Just recently released on Thirsty Ear, is SUSTAIN , a recording by the Mat Maneri Quartet with a special appearance by Joe McPhee on soprano sax. The ensemble is made up of Mat Maneri on viola, William Parker, string bass, Gerald Cleaver, drums and Craig Taborn on keyboards.
If there ever has been a recording that testifies to the intensity of one musical dynamic, it is this one. The idea of SUSTAIN is line, musical line, the duration of it, the complete forwardness of the music. The recording becomes the result of how within the limits of the dynamic, the various combinations of the instruments produce an everlasting sound. The pre-eminence of the capacity of each instrument within the ensemble to maintain the predominant texture is not overlooked either. The way in which the exquisitely titled cuts are arranged poeticizes the very idea of the tightness of the concept of the recording and transmits the idea of the glorious essences that exist within the instruments that constitute the quartet. Each instrument is not only played, but, inclusively, also exercised, stretched, pushed, bent: or more simply put, out and out blessed.

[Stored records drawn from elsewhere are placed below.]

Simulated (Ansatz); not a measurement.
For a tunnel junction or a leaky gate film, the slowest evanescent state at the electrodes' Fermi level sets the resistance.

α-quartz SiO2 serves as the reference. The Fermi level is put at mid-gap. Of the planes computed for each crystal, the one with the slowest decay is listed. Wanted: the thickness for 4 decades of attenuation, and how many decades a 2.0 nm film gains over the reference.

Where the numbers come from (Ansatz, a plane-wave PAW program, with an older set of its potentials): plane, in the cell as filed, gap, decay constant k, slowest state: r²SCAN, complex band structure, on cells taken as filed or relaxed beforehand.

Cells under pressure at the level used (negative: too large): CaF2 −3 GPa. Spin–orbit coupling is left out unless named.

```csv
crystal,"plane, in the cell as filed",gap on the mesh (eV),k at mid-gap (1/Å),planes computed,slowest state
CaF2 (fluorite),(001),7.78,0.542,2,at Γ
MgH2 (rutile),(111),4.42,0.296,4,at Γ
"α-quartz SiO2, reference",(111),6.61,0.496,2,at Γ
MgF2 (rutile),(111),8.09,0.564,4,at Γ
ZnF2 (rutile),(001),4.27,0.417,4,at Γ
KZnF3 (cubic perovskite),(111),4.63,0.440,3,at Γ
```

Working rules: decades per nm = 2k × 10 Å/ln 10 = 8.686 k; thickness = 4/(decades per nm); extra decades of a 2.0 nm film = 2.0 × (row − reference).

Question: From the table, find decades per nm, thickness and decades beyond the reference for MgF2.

I cannot emphasize enough Maneri’s commitment to the course of the CD. Even when the entire group is active, it is moving in a way that unquestionably exhibits the nature of the sustained line. Rhythmic content is interjected but in a way that is continuous & unbreakable. The instruments work within this context as if to wrap around the invisible temporal structure to maintain sound integral to the continuation, not to act as vehicles for ornamentation or accentuation. Every note, every phrase has its purpose to lend to the set of sonorous abstractions.
Originally, Maneri establishes the standard of the meaning of ‘sustenuto’. Sustenuto does not indicate repetition; sustenuto demands the activity of drawing out, elongating, breathing the very notes that are being played so as to exert tonal intransigence, stamina and determination which, in itself, necessitates volumes of concentration bordering on, and no doubt sharing the space of, meditative centering. Maneri’s solo is followed in kind (alternately, that is, in between group mixtures) with solos by Taborn on piano, Parker on string bass, Cleaver on drums and finally, McPhee on soprano sax.
Taborn slowly and methodically moves single acoustic keyboard notes into an array of chords, then chords interspersed with notes & thrills & repetitions, never leaving the resonance of the strings close to the sounding board. A master of the continuous line, Parker bows from the deepest of the deep to the lightest stroke possible where it seems like only the resin on the bowstrings is being heard. Cleaver rattles & strokes the cymbals in an incredibly straight, only seldom flickering direction. And McPhee closes the entire recording with a solo where any pitches from the sax accent the melodious air blown in between the reed and the mouthpiece.
SUSTAIN addresses how we have to keep going in this life, no matter what the circumstances surrounding us are. Maneri’s intelligent approach to this concept , which after awhile becomes a belief, is truly exceptional. Creation is the bridge between reality and transcendence. Maneri has constructed a magnificently sturdy bridge.